Terrence L235/320 N211AL
If you know or even care:
In general, LNC2's as originally designed seemed to better tolerate a CG at
the forward edge of the envelope rather than flight at or towards the
rear. This includes adequate elevator control at flare during
landing. Lancair tested the long engine mount on an LNC2 that moved
the forward CG edge +1.5" and there were no flight problems.
Hmmmmmm.........
Consider that the LNC2 wing has a dramatic change in pitch forces when
the flap is moved between its designed standard position and into -7 degrees
reflex. In my airplane at around 140-160 KIAS the difference in those
two flap positions is approximately a measured 6 degrees in attitude
(couldn't measure the AOA delta). It is clear that moving the flaps
sightly out of reflex (1 or 2 degrees) can help resolve uncomfortable flight at
rear CG conditions by pitching the nose down some and altering the AOA.
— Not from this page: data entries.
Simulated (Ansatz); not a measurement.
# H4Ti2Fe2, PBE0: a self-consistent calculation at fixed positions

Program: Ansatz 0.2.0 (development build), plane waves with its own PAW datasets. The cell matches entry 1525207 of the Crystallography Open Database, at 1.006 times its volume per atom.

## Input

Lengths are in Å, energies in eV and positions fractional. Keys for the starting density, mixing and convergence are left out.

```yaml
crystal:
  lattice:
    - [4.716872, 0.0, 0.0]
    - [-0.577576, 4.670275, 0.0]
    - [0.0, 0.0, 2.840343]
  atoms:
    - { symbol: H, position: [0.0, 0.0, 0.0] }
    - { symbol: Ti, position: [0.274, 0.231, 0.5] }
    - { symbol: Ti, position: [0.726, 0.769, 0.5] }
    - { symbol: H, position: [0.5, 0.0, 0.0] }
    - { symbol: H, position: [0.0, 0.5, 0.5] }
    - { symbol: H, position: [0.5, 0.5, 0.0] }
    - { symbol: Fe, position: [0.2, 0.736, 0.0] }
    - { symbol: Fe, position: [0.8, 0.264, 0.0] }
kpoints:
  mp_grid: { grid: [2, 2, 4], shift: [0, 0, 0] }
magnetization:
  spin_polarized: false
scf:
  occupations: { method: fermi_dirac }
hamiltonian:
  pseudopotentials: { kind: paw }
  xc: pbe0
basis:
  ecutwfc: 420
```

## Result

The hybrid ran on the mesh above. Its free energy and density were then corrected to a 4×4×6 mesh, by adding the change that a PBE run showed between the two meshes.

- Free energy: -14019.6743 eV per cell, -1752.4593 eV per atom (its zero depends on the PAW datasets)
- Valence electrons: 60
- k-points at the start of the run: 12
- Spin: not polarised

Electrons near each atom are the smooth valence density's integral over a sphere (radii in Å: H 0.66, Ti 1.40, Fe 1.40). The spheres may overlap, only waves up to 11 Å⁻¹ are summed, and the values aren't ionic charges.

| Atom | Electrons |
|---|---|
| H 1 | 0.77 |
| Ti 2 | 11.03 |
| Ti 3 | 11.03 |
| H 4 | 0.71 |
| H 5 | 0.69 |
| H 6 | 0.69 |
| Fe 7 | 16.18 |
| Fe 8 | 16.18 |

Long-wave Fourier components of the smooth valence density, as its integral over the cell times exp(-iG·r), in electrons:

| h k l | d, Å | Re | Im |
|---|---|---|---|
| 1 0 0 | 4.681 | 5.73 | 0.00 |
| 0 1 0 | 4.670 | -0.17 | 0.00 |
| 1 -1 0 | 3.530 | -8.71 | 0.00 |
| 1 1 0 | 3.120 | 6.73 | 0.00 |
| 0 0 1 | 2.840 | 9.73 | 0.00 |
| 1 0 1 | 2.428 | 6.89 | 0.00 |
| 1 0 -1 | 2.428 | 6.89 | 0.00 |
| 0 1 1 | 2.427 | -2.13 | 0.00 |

Perhaps the rear CG and small tail at cruise leads to some flight instability
that cannot be overcome by the size of the tail?
So, here is the question: If the CG range was calculated for the
normal state of the wing (flaps not in reflex), is it possible that the range is
too far back for normal cruise flight with the flaps in full reflex?
If so, should the POH aircraft data include two ranges based on these
two flap positions? What does such a change do to the forward CG
limit?
Of course, this might raise the same question with the 200 series
aircraft. Why? Well, the faired in position of the flaps for 200
series aircraft is the not-in-reflex position while the plane cruises with the
flaps reflexed and not faired in. The 300 series aircraft has the flaps in
reflex when they are faired in to the
fuselage.
When considering an answer, remember that wings designed to operate by
changing shape (TE goes through some reflex angles) have been primarily used in
tailless airplanes and the TE position controls the pitch balance of the
airplane. I have no idea how the CG range for such an aircraft is
determined.
Your humble servant,
Grayhawk
|